NATURE OF BUSINESS: The operations of SEG include all activities relating to the
direct and indirect acquisition, ownership, administration and operation of
power generating facilities located in Schkopau, including the purchase of fuel
and the sale of energy produced in the facilities. The business of the company
further constitutes all activities relating to the supply of management,
maintenance and consulting services in respect of power stations and related
plants. The company is authorized to take all other actions and engage in all
other businesses, which appear to be necessary and useful, in order to carry
into effect the purpose of the company. In particular it is authorized to hold,
acquire and create subsidiaries, branches, companies and interests in other
enterprises.
NOTE B SUMMARY OF SIGNIFICANT ACCOUNTING POLICIES
ACCOUNTING PRINCIPLES: The financial statements of SEG have been prepared in
accordance with the German Commercial Code, which represents accounting
principles generally accepted in Germany ("German GAAP"). German GAAP vary in
certain significant respects from accounting principles generally accepted in
the United States of America ("US GAAP"). Application of US GAAP would have
affected the results of operations for the years ended December 31, 1999, 1998
and 1997 and shareholders equity at December 31, 1999 and 1998 to the extent
summarized in NOTE C to the financial statements. All amounts herein are shown
in thousands of Deutsche Mark ("TDM") unless otherwise stated.

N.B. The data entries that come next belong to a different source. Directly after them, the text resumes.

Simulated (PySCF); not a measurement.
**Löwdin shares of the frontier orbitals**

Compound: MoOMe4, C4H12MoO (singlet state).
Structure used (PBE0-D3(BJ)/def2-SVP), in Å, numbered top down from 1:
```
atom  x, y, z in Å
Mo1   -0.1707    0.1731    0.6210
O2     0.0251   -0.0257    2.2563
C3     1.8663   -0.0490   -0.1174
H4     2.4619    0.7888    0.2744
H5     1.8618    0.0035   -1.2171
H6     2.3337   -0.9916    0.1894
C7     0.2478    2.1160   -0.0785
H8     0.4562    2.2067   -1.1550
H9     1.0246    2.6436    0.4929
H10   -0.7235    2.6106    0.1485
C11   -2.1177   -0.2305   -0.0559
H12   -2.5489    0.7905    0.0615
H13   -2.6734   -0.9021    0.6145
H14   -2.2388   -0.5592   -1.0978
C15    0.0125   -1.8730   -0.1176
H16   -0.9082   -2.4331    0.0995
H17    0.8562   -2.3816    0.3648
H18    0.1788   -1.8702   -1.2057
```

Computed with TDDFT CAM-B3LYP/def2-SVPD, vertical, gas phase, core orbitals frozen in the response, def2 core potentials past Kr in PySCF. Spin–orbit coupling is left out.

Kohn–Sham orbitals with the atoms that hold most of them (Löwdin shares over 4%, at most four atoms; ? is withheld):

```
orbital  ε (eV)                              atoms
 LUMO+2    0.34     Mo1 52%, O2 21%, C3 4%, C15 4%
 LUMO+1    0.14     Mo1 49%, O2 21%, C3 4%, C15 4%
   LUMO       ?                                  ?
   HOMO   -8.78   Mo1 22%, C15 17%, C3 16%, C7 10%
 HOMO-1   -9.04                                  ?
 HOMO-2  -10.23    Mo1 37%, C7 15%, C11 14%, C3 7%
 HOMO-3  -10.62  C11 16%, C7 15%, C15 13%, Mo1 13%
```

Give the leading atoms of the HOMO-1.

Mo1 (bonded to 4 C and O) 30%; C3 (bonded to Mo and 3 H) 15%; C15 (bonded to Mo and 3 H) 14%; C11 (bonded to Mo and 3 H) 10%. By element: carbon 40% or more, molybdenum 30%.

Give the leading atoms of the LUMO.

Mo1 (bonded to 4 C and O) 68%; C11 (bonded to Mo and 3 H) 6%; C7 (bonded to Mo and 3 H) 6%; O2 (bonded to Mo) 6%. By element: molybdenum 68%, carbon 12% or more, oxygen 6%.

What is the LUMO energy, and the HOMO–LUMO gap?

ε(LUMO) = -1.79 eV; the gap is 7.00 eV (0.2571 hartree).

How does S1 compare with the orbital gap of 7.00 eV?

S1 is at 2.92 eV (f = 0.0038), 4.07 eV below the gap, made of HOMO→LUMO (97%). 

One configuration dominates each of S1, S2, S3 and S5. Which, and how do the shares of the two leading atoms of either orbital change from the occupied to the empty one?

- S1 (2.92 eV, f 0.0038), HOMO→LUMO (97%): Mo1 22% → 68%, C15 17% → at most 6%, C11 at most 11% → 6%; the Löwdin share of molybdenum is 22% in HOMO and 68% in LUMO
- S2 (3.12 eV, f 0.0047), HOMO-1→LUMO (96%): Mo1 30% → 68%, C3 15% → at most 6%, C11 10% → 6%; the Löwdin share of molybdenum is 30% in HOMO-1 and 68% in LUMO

CONSOLIDATION: SEG does not prepare German GAAP consolidated financial
statements. SEG owns a 98% share of its affiliated company (subsidiary) Saale
Energie Service GmbH ("SES"). The investment in SES is included at cost in SEG's
financial statements. Furthermore, SEG holds a 41.9% share in the Kraftwerk
Schkopau GbR ("GbR") and a 44.4% share in the Kraftwerk Schkopau
Betriebsgesellschaft mbH. These companies are included at cost and referred to
as participations in these financial statements.
USE OF ESTIMATES: The preparation of financial statements in conformity with
generally accepted accounting principles necessarily requires management to make
estimates and assumptions that affect the reported amounts of assets and
liabilities and disclosure of contingent liabilities at the balance sheet date
and the reported amounts of revenues and expenses during the reported period.
Actual results could differ from those estimates.
TOTAL COST METHOD: The statement of operations is presented according to the
total cost (or type of expenditure) format as commonly used in Germany.
According to this format, production and all other expenses incurred during the
period are classified by type of expenses.
REVENUE RECOGNITION: Revenue is recognized when title passes or services are
rendered, net of discounts, customer bonuses and rebates granted.
FIXED ASSETS: Fixed tangible assets are recorded on the basis of acquisition or
manufacturing cost and subsequently reduced by scheduled depreciation charges
over the assets' useful lives.
FINANCIAL ASSETS: The long-term loans and investments are recorded at cost.
INVENTORIES: Inventories are accounted for at historical purchase cost.
RECEIVABLES AND OTHER ASSETS: All receivables are recorded at nominal value. An
allowance for doubtful accounts is recorded and deducted from the trade
receivables balance for unexpected uncollectable accounts.
BANK BALANCES: Bank balances include current accounts and time deposits.
ACCRUALS AND LIABILITIES: Accruals have been recorded for known obligations at
the balance sheet date at the amounts of the estimated liabilities. Liabilities
are valued at the amounts outstanding.
5
<PAGE> 8
SAALE ENERGY GMBH
NOTES TO THE FINANCIAL STATEMENTS
(IN THOUSANDS DM)
EXTRAORDINARY ITEMS: These are non-recurring income and expenses, which do not
result from the ordinary activities of the company. The extraordinary income and
expenses are disclosed in NOTE O to the financial statements.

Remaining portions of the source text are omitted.